BULWER-LYTTON, Neville. BAUDELAIRE. ~ Vingt poèmes de Charles Baudelaire illustrés par Neville Lytton. [Twenty poems by Charles Baudelaire].
Oblong folio (380 × 575 mm), 53 leaves (which include a calligraphic title-page, 13 leaves of illustrations and 39 calligraphic text leaves), with a total of 20 original watercolour and gouache illustrations (6 full page, c. 230 × 400 mm and 14 smaller, c. 230 × 180 mm), 2 of the text leaves with calligraphic borders, various ornaments including illuminated initials and calligraphic tailpieces. Occasional browning/offsetting but generally very clean. All mounted on original guards in a contemporary full vellum binding.

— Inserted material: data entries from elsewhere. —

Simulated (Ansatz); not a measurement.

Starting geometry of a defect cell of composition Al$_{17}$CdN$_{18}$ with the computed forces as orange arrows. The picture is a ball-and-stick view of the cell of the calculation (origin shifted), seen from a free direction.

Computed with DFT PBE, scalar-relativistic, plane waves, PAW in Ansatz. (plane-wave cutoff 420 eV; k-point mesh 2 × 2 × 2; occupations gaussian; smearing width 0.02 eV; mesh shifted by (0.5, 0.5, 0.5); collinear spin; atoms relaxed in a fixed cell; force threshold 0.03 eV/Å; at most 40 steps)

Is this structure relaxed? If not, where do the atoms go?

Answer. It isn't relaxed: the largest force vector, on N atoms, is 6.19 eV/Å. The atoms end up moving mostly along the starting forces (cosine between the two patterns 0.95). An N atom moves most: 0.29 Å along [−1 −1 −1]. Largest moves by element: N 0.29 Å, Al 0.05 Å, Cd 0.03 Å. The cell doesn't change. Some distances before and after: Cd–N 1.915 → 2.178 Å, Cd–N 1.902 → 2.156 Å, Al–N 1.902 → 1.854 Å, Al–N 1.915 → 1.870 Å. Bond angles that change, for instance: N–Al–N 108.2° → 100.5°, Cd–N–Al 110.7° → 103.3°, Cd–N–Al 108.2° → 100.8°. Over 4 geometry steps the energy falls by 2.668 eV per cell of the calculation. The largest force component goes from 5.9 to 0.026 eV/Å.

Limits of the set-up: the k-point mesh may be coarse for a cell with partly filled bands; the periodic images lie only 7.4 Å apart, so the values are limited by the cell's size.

A spectacular and unique interpretation of Baudelaire by Neville Lytton including twenty original watercolours with illuminated borders. Each of Lytton’s images is in the visionary tradition ― most have an otherworldly quality, and some border on Surrealism.The twenty poems comprise: Le Calumet de la Paix - Bohémiens en voyage - La Géante - Le Cygne - La Beauté - L’Idéal - La Vie antérieure - Sisina - Un Voyage à Cythère - XVIII - A une Passante - L’Albatros - L’Ennemi - Bien loin d’ici - Une gravure fantastique - L’Amour et le Crâne - La Cloche fêlée - Le Voyage - Le Balcon - Les Bijoux.
Most of the poems are given in two calligraphic versions, one probably written with a steel nib, the other with an oblique nib, perhaps a quill-pen. Three poems appear in only one version: La Cloche fêlée in steel nib version only and Le Balcon and Les Bijoux only in quill pen.
Neville Bulwer-Lytton (1879-1951) was grandson of the novelists Edward Bulwer-Lytton and Rosina Doyle Wheeler and his siblings included the suffragette Constance Lytton and Emily Lutyens. He was a man of many parts: a military officer, cricketer, Olympic athlete and artist; educated at Eton and the École des Beaux-Arts. He was also an accomplished morris dancer and played an ivory flute.
Among several notable portraits, he painted George Bernard Shaw in papal robes (in imitation of Velazquez) and a series of fashionable women in sumptuous velvets and silks, but he is best known for the series of First World War frescoes for the Victory Hall at Balcombe, Sussex. Throughout his career he also painted watercolour miniatures, intensely detailed with a distinctive coloration; a style entirely suitable for these Baudelaire illustrations. His first wife was Judith Blunt, daughter of Wilfrid Scawen Blunt (divorced in 1923), and he was an important member of circles of artists and connoisseurs around the turn of the 20th century. He was friendly with Sydney Cockerell, spent weekend with the Churchills, and Eddie Marsh claimed that it was meeting Lytton that inspired his love of collecting. In 1924 Lytton married Rosa Alexandrine (Sandra) Fortel of St Rambert-en-Bugey, near Lyon and settled in France, asborbing himself deeply in French artistic culture. He wrote: ‘‘I love France because I am an artist, and in this glorious country artists are considered to be sacred --- to them gratitude is shown for the renouncing of material wealth and worldly values and the adoption of a life of struggle which as a rule is only understood by a small number of contemporaries’ (‘Reasons why I love France’ in Life in Occupied France, 1942).